Good point. I did not know how meteor processes the oplog. And that could be a problem. So I took a look.

Oplog handling

It seems that meteor will process the entire oplog unless the number of oplog operations exceeds a max threshold. That max threshold is setable via an environment variable: METEOR_OPLOG_TOO_FAR_BEHIND. The default is 2000 operations, which is 1000 more operations than the max of a Bulk operation (see below).

I also found this issue #2668 that looks like it was the motivation for the creation of the METEOR_OPLOG_TOO_FAR_BEHIND feature. And it outlines the pitfalls of using oplog tailing for very large #'s of document operations.

Bulk Operations

I found this article and this Mongo documentation on how bulk operations work. The summary:

Bulk operation commands max out at 1000 operations for a single DB operation.
Bulk operations cannot mix operation classes to be executed to completion on the Mongo server side.
If your scenario is less than 1000 operations then the server operations will happen as one operation from the server perspective.

In my case, for publishable collections I only use Bulk insert class of operations. Typically, this will create 100’s of document updates not 1000’s. (I read in data from an external source to a scratch collectin, update the documents in the scratch collection with some extra processing then bulk insert the documents into a meteor published collection.)

Implications?

I think what this implies is:

If you have less than 1000 operations in your Bulk operations then this can be viewed as a single operation from Mongo DB to server to client in Meteor. (Server performance processing the oplog fast enough is another issue)

My Case

For my case, I instrumented the DDP updates on my client. Without the bulk operations I would get intermediate results on my subscriptions. With Bulk operations ~100 Bulk operations would appear on my client as a single subscription update.

For my scenario this appears to work. And now that I researched it a bit I am more confident about why it works .

But it certainly would not satisfy large document modifications > 1000. And even 100’s of updates could cause the server to choke processing the Oplog depending on how a scenario would work.

Interested in any feedback…
Thanks!

mattmccutchen · February 19, 2017, 6:25pm

To be clear, this may work every time in your setup, which may be all you need, but it’s not a guarantee like my (much more invasive) technique provides. I don’t know exactly what the oplog tailer does for Mongo bulk operations, but at some point a separate DDP message has to be sent for each updated document because DDP doesn’t have any concept of a bulk operation. By default, the DDP client will buffer incoming updates into a single batch for up to 500 ms as long as there is no 5 ms gap in the incoming stream (parameter definitions). If there’s a network blip, for example, that could cause a gap in the stream that would cause the client to process the updates until that point as a batch and see intermediate data. (Unless the entire set of DDP messages corresponding to the bulk operation is somehow indivisible at the network level, which I highly doubt.)
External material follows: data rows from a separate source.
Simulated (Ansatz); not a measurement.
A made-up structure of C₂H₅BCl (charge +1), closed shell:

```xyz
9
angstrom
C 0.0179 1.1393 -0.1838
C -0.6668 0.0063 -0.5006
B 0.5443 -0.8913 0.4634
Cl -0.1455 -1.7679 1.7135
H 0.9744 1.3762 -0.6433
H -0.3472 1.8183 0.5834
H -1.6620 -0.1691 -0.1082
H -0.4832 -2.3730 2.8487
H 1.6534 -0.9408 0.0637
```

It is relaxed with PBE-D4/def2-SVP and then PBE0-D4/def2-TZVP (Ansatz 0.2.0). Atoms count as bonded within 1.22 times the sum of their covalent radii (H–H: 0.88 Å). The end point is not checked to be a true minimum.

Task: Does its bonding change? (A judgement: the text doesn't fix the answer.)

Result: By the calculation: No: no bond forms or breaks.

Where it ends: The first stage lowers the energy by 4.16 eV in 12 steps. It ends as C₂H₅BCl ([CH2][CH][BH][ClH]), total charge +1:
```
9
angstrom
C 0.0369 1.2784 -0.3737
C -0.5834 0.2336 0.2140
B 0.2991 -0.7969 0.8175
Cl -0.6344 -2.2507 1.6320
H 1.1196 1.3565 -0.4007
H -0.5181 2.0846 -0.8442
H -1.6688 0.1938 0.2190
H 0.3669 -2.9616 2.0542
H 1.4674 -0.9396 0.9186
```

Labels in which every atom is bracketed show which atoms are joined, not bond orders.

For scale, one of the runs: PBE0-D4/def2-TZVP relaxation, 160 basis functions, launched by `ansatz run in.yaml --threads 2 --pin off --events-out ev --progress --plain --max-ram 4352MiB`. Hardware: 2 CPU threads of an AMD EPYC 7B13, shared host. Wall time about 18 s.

brucejo · February 19, 2017, 6:36pm

thanks @mattmccutchen.

Gotcha. I was thinking about my response and I did not really understand how DDP decides how much to send to the client. Your explanation of how it works would point to problems with my solution under quite a few scenarios. All I would need to do is blow out the 500ms DDP update window.

I also realized that my usage scenario is not as sensitive to incomplete collection data as it is to intermediate collection data (which I solve by putting into the scratch collection).

Thanks again for your feedback.